Ultimately,  ~1,000 of the 1,600 images were labeled. Label Assist likely saved me ~5-10 seconds per image, which corresponds to 75-150 minutes for the 900 images where manual labels were applied! Woo. Onto the next.

Step 3: Train the Model

To train the model, I could grab an open source architecture or make use of an autoML for a quick prototype. For speed of setup, I opted for the latter. Roboflow's one-click training meant I only needed to make...one click...to start training my model after labeling.

0:00
/
Roboflow Train is a quick way to train a model with one-click

(Before Training, I did also add some pre-processing steps and augmentations to create variations of the images.)

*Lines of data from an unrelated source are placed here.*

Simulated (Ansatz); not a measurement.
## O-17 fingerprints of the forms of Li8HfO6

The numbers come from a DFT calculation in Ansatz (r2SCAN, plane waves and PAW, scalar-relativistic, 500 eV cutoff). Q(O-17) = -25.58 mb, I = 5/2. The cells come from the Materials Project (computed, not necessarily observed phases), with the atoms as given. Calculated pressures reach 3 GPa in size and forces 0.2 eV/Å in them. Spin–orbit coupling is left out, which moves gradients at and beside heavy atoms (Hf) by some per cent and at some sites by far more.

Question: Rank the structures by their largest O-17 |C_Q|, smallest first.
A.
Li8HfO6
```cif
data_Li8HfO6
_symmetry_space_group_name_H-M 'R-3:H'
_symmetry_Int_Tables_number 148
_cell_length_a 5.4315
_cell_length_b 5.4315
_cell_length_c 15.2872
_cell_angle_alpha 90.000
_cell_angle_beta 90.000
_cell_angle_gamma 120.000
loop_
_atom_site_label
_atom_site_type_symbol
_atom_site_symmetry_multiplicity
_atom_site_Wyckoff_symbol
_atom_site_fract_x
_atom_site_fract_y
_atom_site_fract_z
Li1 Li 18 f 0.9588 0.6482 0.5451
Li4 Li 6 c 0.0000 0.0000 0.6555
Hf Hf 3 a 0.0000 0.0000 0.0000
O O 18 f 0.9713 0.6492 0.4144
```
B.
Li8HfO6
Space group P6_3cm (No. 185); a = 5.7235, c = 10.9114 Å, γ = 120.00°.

When the model finished training less than an hour later, the results looked accurate enough for my use case! Woo, onto the next.

Training results from the latest model iteration.

Step 4: Webcam Deployment

I planned to use the webcam I have perched over top of the tennis courts to be the source of data at inference. I'd pass the webcam images to the model we trained to determine if the courts were empty or not.

To deploy on a USB webcam, I wrote a Python script to take images and then send them to the inference API that is ready to use from the model that finished above. (Note to fellow rookies – these two tutorials are great to help me get set up.) Here's a look at the code I pieced together to get this part working:

import cv2
import time
import io
import cv2
import requests
from PIL import Image, ImageOps
from requests_toolbelt.multipart.encoder import MultipartEncoder
import math
from twilio.rest import Client
Installing dependencies
photos_to_take = 5

# take the photos
for x in range(photos_to_take):
    cap = cv2.VideoCapture(1)
    ret, frame = cap.read()
    photo_path = ''.join(['RF_project/webcamphoto',str(x+1),'.jpg'])
    cv2.imwrite(photo_path, frame)
    cap.release
    time.sleep(3)
Taking and saving images from my webcam

OpenCV can be used to take and save five photos at 3-second increments. One note here - cv2.VideoCapture() takes the path of your webcam. Depending on your setup, this value might be 0, 1, or a different number.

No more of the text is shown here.